Wednesday, October 3, 2007

Really important things

like cars.

We'll need a new one because in a few months we won't all be able to smoosh into the minivan any longer. Whaddaya think? A burb? But those drink soooo much gas and thirst for more. And NO I will NOT be caught driving one of those excruciatingly large vans that seat 500. The minivan was hard enough on my ego.
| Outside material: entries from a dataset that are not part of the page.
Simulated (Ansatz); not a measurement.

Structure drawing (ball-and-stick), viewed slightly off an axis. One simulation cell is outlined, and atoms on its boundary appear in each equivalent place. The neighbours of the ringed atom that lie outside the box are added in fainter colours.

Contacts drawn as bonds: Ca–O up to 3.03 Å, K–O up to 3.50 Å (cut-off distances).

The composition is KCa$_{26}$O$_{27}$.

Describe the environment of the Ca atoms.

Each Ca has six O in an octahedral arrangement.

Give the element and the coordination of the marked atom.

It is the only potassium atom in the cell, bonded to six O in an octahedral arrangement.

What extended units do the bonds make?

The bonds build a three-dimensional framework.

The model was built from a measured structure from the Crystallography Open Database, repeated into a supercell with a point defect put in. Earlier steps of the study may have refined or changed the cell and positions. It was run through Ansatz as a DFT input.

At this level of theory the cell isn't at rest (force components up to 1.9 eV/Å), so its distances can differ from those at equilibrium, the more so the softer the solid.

Speaking of cars, I realize that I have a problem. I've named it vehicular profiling. I categorize people according to the cars that they drive. When I met Husband, he drove a Malibu. Perfect, I thought. It seated four, wasn't flashy, screamed stability, and was always spotless.

Other examples:

  • BMW (any model) = so self propelled that they will step on others to reach the top
  • Honda Odyssey = a bit snobbish but at least they aren't driving the beamer anymore (I want one of these, by the way, and have never even driven a bmw. But I did have a crush on a boy in middle school who's initials were bmw. Get your mind outta the gutter.).
  • Ford Focus = young, likes new things and buys them even though they can't afford them, also enjoys speed
  • Acura Integra = spends a lot of time on being good looking but has bad intentions
  • Old Beat Up Pick Up Trucks = now that's just hot. I have no idea why but it's true.
  • Volkswagen Jetta or Gulf = in between two places: childhood and adulthood
  • Scion: Pa-leeze.

I can't think of anymore models right now... All I can hear is Mr. P sniffing. I think that he may have a cocaine problem. He sniffs and sniffs even though there is nothing there and when I tell him to stop, he does... just like that. It's a new bad habit that only occurs when he's bored.

I betcha that those kids at his school hooked him up.

Really important things.


Dancer said...

you are too funny...I roll my eyes in laughter

Abbie said...

lol, my beat up saturn wiht more than 180,000 miles on it, says I'm a cheap poor poor person.
That car is a real trooper.

Anonymous said...

What would a VW bug convertible or a Ford Expedition mean?

Raquel said...

Is this a loaded question?? I'm still crackin' up from your response on Dawne's blog...

Angie said...

I drive a red focus - 2 me it says "Too cramped for a 5 year old and often a 1 year old nephew in the back" But Rocky bought it and pays for it, so I can't complain. (too much) Now he wants me to get a mini van. I'm with ya on the mini van thing. Unless he plans on giving me more babies soon, one child at 26 does not a mini van driver make.

Raquel said...


HAHAHAHA! (imagine that that laugh sounded like me imitating an evil laugh)

Welcome to the I-hate-minivans-but-I -drive-one-anyways-club! Or maybe not. Maybe you'll get a ginormous ford explorer and you'll splash me as you speed on by (looking WAY cuter than myself).